1.2 Other Offices. The Corporation may have offices at such places within and without the Commonwealth of Kentucky as the Board of Directors may, from time to time, designate or the business of the Corporation may, from time to time, require.

ARTICLE II

CAPITAL STOCK

2.1 No Capital Stock. The Corporation shall have no capital stock or stockholders, and its business and affairs shall not be conducted for private pecuniary gain or profit, nor shall any of its gain, profit, or property inure to the incorporators thereof, nor to any officer or director thereof, except as otherwise provided in Article V of its Articles of Incorporation, as to compensation for services rendered, but its entire gain, profit, net earnings, and property shall be devoted exclusively to the charitable and other uses and purposes set out in Article III of its Articles of Incorporation.
ARTICLE III

MEMBERS

3.1 Annual meetings. The annual meeting of the members (collectively, the “Members” or individually, a “Member”) shall be held at such time, place and on such date as the Board of Directors may designate, the date to be no later than six months following the end of the Corporation’s fiscal year. The purpose of such meeting shall be the election of directors and the transaction of such other business as may properly come before it. If the election of directors shall not be held on the day designated for an annual meeting, or at any adjournment thereof, the Board of Directors shall cause the election to be held at a special meeting of the members to be held as soon thereafter as may be practicable.

3.2 Special Meetings. Special Meetings of the members may be called by the President, by a majority of the Board of Directors or by Members holding not less than one-third of the voting power of all Members entitled to vote at such meeting.



3.3 Place of Special Meeting. The Board of Directors may designate any place within or without the Commonwealth of Kentucky as the plate for any special meeting of the Members called by the Board of Directors. A waiver of notice signed by all Members may include a designation of any place, either within or without the Commonwealth of Kentucky, as the place for the holding of such meeting. If no designation is properly made, or if a special meeting be otherwise called, the place of meeting shall be at the registered office of the Corporation in the Commonwealth of Kentucky.

3.4 Notice of Annual or Special Meeting. Written notice stating the place, day and hour of the meeting and, in case of a special meeting, the purpose or purposes for which the meeting is called, shall be delivered not less than 10 days nor more than 35 days before the date of the meeting, either personally or by mail, by or at the direction of the President or Secretary, or the person calling the meeting, to each Member of record entitled to vote at such meeting. If mailed, such notice shall be deemed to be delivered when deposited in the United States mail in a sealed envelope addressed to the Member at his address as it appears on the records of the Corporation, with postage prepaid.

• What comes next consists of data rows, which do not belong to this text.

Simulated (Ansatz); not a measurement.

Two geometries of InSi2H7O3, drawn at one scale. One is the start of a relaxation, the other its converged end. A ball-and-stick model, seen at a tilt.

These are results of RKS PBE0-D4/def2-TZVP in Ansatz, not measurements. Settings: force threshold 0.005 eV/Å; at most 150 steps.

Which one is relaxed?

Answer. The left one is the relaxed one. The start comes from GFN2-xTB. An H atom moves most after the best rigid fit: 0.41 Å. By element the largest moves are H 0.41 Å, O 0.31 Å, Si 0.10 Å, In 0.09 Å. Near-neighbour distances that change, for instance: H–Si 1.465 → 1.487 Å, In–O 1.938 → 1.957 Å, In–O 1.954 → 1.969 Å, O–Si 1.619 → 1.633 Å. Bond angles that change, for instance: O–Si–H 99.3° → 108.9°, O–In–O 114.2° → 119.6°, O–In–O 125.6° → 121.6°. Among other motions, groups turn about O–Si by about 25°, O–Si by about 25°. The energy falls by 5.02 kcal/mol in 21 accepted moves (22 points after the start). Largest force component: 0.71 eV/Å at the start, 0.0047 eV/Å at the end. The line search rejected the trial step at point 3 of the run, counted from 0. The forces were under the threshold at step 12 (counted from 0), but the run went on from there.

3.5 Waiver of Notice, Any Member may waive notice of any meeting. The attendance of a Member at any meeting shall constitute a waiver of notice of such meeting, unless the Member attends the meeting for the sole express purpose of objecting to the transaction of any business because the meeting is not lawfully called or convened. Whenever any notice is required to be given under the provisions of these By—laws, the Articles of Incorporation, or otherwise by law, a waiver thereof in writing, signed by the person or persons entitled to such notice, whether before or after the time stated therein, shall be equivalent to the giving of such notice.

3.6 Quorum. Unless otherwise stated herein, Members holding 20% of the votes then entitled to be cast on the matter to be voted upon, requested in person or by proxy, shall constitute quorum at any such meeting.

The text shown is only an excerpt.